1.28.2008

Romney and McCain going all out in the Sunshine State

With Huckabee voluntary giving up on the nomination and Giuliani fading into irrelevance, the race is more than ever an all-out showdown between John McCain and Mitt Romney. And while seven polls out this morning showing a Romney-McCain toss-up in the Sunshine State, there were some hints of McCain pulling ahead in the wake of Crist's endorsement.

Well, think again. Two new polls have good news for Romney -- and both were taken exclusively on Sunday, so after what was supposed to be a good news cycle for the Arizona Senator:

  • PPP has Romney pulling ahead 35% to 28% with Huckabee at 13% and Giuliani at 12%. Among those who made up their mind in the past week, Romney leads by an outstanding 47% to 28% and he is also ahead among those who have already voted, 39% to 30%. This could very well be an outlier, but keep in mind that a Datamar poll out yesterday also had Romney up big. Nonetheless, given that nearly all other polls show the two front-runners separated by one or two points don't put too much stock on a clear Romney lead.
  • The second poll is SUSA's survey that has Romney slightly up 32% to 31%, much more in line with other surveys. Giuliani is at 16% and Huckabee at 13%. Three days ago, McCain was up 30% to 28% so Romney has picked up some support. And among those who have already voted, Romney is up 36% to 31% -- which confirms PPP's number and bodes well for Romney.
Considering McCain has long detested Romney and that their New Hampshire race was particularly vicious, it is not surprising that the two candidates are at each other's throats in Florida. McCain's decision to twist Romney's words on a withdrawal timetable upped the rhetoric, and Romney is now striking back.

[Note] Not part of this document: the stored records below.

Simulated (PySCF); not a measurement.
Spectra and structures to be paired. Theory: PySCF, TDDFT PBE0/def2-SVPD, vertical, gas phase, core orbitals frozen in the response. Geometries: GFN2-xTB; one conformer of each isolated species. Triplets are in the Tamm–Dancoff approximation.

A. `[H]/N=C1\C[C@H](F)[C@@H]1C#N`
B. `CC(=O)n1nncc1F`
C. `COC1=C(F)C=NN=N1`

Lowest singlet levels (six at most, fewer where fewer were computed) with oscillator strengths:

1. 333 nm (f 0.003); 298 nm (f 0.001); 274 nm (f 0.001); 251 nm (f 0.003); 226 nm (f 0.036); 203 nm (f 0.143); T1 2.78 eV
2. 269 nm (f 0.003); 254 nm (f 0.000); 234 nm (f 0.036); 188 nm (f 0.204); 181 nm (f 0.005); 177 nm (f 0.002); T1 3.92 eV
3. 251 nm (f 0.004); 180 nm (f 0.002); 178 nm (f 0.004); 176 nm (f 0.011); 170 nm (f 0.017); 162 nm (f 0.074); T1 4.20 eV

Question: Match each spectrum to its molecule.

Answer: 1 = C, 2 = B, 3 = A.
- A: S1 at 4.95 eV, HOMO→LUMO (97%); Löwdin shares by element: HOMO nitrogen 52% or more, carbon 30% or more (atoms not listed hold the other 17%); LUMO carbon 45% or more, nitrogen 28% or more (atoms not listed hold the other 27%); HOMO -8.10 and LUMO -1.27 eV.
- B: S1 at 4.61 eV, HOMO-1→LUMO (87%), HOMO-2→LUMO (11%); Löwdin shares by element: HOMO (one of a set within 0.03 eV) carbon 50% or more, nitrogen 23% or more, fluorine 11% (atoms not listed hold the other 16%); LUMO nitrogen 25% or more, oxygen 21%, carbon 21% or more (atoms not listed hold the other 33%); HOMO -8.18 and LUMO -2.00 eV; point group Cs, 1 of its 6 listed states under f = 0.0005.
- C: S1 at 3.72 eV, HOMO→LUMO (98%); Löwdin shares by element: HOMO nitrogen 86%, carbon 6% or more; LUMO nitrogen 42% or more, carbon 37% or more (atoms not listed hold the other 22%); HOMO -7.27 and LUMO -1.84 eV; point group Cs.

The former Massachusetts Governor is no Huckabee; he wants to win, and he knows what he needs to do to hurt McCain: Remind conservatives of why they've always distrusted their new front-runner. This might all be too little and weeks too late, but Romney's new strategy is to hammer McCain for everything in his record that has given him a maverick reputation.

Romney's exhibit A is McCain's parading around Florida with Joe Lieberman, who endorsed his Senate colleague despite still being a Democrat and has been stumping for him in the state in the past few days. I am actually at a loss to explain why McCain would think this is a good idea. His big problem has always been the conservative vote and he has the moderate vote pretty much locked up at this point; not only that, but if there is one state in which Lieberman's image is probably more closely associated with that of a partisan Democrat than a centrist almost-Republican, it's probably in Florida where memories of the 2000 recount are still vivid. In any case, Romney used this association on Fox News this morning. Asked about McCain's economic record, Romney answered among other things: "In particular, McCain–Lieberman, this is a bill that would add a $1,000 to people's gasoline bill every year, a gas tax if you will."

And Romney is broadening this attack by reminding voters of McCain's flirtation with all sorts of Democrats, for example the rumors of his becoming John Kerry's running-mate back in 2004. Romney is now blasting away with a robo-call reminding voters of McCain's supposedly Democratic leanings:

You can learn a lot about a candidate by looking at their friends. John McCain and Ted Kennedy wrote an amnesty bill. And McCain teamed with another liberal Democrat to write campaign finance reform. John McCain also joined with Democrats to vote against the Bush tax cuts. And listen to what Bill Clinton said about John McCain just last week. Bill Clinton audio: 'She and John McCain are very close.'

In response, McCain went after Romney's flip-flops ("He has consistently taken both sides of any major issue. He has consistently flip-flopped on every issue") and he brought up Romney's electability (or lack thereof). He also went out with a new radio ad blasting Romney's Massachusetts record.

Remember how this week was meant to be Giuliani's last stand? The media was supposed to spend 7 days covering Giuliani who was not going to suffer at all, claimed the campaign, from his skipping the early-states. As I have been repeating since early September, Giuliani's strategy simply made no sense: Even if there was no clear front-runner by Florida, there were going to be candidates who had won previous candidates who would come in as prior victors. In other words, Giuliani was hoping that the race would remain muddied and that he would benefit, but even in that scenario it was unclear how he could possibly recover -- and that is exactly how it has played out over the past month. The first five contests made the race into a McCain-Romney showdown, and Giuliani has been unable to fit in.

Giuliani surprisingly declared today, "The winner of Florida will win the nomination" (via the LA Times). He might not be entirely right (a Romney win would in no way ensure a Romney nomination) but he has at least finally realized that Florida is indeed his first and last stand. Does this mean he will drop out prior to Super Tuesday if things don't go well tomorrow? That could totally scramble the field in states like New York and New Jersey.